Michael Spooner, lead architect on the project, said: "We have designed a building around those who communicate visually, through sign language. Light is incredibly important, and natural light permeates the whole building. The outside of the building is covered in multicoloured ceramic 'brise soleil' that maximises daylight and controls glare, as well as helping the building stay cool. The new building also has very good acoustics, so deaf children can make the most of the hearing they do have.
"Not surprisingly, deaf students are incredibly visual. The building exterior therefore incorporates colour, representing the progression from pre-school to college, as well as texture, resulting in a façade that changes from side-to-side, and depending on the time of day."
The architects have also maximised the open spaces within the academy. Mr Spooner said: "It's hard to communicate in sign language if you can't walk down a corridor side by side because it is not wide enough, or if the rooms are too small to enable a class to all see each other. Deaf children can't sit in rows – they need to see each other to communicate, so they need to sit in semi-circles or horse-shoe shapes.
"We have also made the interior spaces more fluid and softer, eliminating sharp corners and sudden encounters."
The academy is run by one of Exeter's oldest charities, which has operated since 1827. The new building will enable it to expand its services, improving the lives of deaf people of all ages.
Jonathan Farnhill, chief executive of the Deaf Academy, said: "The new academy will be an inspiring, creative environment which will enable deaf children to thrive and achieve more than they ever felt possible.
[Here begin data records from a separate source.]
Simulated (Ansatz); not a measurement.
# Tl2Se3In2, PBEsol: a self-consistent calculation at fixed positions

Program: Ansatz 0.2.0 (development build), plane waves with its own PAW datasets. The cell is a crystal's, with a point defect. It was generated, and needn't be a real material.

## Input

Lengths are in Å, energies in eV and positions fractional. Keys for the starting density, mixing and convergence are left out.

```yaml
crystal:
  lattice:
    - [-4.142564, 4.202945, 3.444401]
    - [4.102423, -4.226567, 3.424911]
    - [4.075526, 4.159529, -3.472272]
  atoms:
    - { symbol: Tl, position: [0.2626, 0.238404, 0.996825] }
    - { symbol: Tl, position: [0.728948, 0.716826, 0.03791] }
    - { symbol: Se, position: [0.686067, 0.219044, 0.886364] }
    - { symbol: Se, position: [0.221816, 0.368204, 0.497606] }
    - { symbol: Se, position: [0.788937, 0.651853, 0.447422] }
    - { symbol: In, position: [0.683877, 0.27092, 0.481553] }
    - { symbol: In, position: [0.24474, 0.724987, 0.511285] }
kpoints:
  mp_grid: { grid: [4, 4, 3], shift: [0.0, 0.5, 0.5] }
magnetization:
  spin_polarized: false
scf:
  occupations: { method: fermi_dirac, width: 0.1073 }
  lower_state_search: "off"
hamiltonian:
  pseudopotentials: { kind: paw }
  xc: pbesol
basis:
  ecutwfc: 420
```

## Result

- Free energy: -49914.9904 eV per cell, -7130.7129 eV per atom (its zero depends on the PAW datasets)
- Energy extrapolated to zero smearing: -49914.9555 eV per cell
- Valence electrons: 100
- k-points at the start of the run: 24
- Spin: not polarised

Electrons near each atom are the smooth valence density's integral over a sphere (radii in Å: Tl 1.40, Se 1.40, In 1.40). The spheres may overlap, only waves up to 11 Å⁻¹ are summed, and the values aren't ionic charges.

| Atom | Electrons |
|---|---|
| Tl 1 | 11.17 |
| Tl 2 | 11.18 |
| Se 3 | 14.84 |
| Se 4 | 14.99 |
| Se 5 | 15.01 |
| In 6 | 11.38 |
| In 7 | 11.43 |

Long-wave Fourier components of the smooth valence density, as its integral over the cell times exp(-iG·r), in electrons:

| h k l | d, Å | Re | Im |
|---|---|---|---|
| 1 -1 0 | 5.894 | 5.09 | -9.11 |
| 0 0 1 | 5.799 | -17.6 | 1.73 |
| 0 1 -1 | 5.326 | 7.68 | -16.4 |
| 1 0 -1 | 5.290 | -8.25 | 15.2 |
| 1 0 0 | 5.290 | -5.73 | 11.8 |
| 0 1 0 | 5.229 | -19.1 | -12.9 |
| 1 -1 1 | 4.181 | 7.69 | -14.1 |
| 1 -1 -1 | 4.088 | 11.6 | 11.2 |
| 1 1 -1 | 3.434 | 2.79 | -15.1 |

"Many of our children come to us with low self-confidence having really struggled previously. This building will stimulate and encourage them to rediscover their enthusiasm and abilities."
Chime, the social enterprise the academy helped establish, will be based on the new site. It delivers audiology services on behalf of the NHS.
It will be joined by other agencies and organisations that work with deaf children and their families.
An application for full planning permission has been submitted to Exeter City Council.